Day: October 28, 2010

three ways to lead?

You’ve probably encountered the idea that there are different ‘leadership styles’ (mirroring, e.g., the differences between introverts and extraverts, etc). In some Christian circles, this observation has been transformed into a typology of leadership — suggesting there are three ways to lead: as a king, a priest or prophet. You may recognise this (from Mark Driscoll’s On Church Leadership):

Prophets tend to be strong at vision, study, preaching, teaching, doctrinal truth, refuting error, and calling people to repent of sin. … Priests have a deep understanding of human suffering and are compassionate and merciful in tending to the needs of hurting people so that they are loved to spiritual maturity. … Kings excel at systems, policies, procedures, planning, team building, mission executing, and simply maximizing resources to accomplish measurable results.
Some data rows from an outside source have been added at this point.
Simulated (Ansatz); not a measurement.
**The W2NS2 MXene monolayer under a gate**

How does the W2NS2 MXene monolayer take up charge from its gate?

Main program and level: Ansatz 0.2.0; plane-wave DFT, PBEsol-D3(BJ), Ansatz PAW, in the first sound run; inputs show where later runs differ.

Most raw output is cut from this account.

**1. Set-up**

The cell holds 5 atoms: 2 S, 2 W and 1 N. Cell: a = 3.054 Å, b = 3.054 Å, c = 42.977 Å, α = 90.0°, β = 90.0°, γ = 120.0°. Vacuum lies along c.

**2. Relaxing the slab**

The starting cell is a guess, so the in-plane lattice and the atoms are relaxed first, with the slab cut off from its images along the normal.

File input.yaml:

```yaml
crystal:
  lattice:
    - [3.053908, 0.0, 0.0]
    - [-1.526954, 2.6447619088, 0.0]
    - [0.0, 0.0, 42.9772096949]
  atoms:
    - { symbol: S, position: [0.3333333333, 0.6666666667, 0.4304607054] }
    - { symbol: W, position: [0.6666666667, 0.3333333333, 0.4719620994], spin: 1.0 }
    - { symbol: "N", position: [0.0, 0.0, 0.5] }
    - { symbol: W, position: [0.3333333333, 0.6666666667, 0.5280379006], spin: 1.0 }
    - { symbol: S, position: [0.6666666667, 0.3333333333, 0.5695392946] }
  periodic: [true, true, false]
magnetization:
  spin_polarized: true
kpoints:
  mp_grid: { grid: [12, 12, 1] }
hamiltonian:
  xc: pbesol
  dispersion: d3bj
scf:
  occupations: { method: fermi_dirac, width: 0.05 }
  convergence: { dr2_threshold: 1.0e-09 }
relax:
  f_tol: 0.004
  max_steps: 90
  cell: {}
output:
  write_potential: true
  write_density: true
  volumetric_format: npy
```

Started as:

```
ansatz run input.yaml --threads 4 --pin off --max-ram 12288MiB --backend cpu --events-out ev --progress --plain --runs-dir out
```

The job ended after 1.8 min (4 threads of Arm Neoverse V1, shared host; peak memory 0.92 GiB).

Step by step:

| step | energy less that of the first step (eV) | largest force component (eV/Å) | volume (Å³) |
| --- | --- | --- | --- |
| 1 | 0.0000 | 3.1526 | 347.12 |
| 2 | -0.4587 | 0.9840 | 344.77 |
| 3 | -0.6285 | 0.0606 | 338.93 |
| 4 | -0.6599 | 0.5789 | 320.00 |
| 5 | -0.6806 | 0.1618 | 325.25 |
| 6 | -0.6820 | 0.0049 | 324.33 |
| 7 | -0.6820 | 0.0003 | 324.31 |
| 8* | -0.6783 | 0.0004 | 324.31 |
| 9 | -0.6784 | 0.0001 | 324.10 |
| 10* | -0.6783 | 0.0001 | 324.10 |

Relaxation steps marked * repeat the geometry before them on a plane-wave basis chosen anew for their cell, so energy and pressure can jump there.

Now, this can claim a venerable lineage — stretching back to Israel’s historical experience of God’s careful governance through its kings, priests and prophets. Better still, since at least the sixteenth century theologians have tied each of these ‘offices’ to Jesus. So perhaps it makes sense to see these rays refracted even when viewed through the prism of the cross.

However, I do feel the need to sound a cautionary note: the way these so-called ‘biblical leadership styles’ apply to Jesus tends to undermine rather than reinforce their differences.

Let me try to illustrate what I mean…

When John Calvin pioneered the application of the ‘threefold office’ to Jesus, he argued that Jesus fulfilled the prophetic and priestly offices as Israel’s long-awaited king. In this he can cite good biblical precedent — the author of Hebrews appears to treat Jesus’ kingship as the necessary (if not the sufficient) condition of his high priesthood.

On the flip side, I’d be inclined to paint Jesus’ kingship in priestly (and prophetic) colours. For Jesus is radically different even from the best of the Old Testament kings. He’s the good shepherd who lays down his life for the sheep, a king who perfectly reveals God (as final prophet) and offers himself once for all through the eternal Spirit to deal with sin.

And Christian leaders are called to be the same (e.g., in 1 Peter 5.1-5).

To me, this suggests that for all the evident differences between Christian leaders, the direct application of the king, priest, prophet typology is ill-advised. For it feels like it threatens to undo the way the roles are drawn together and recast in Jesus, and presented in that form as a model for us.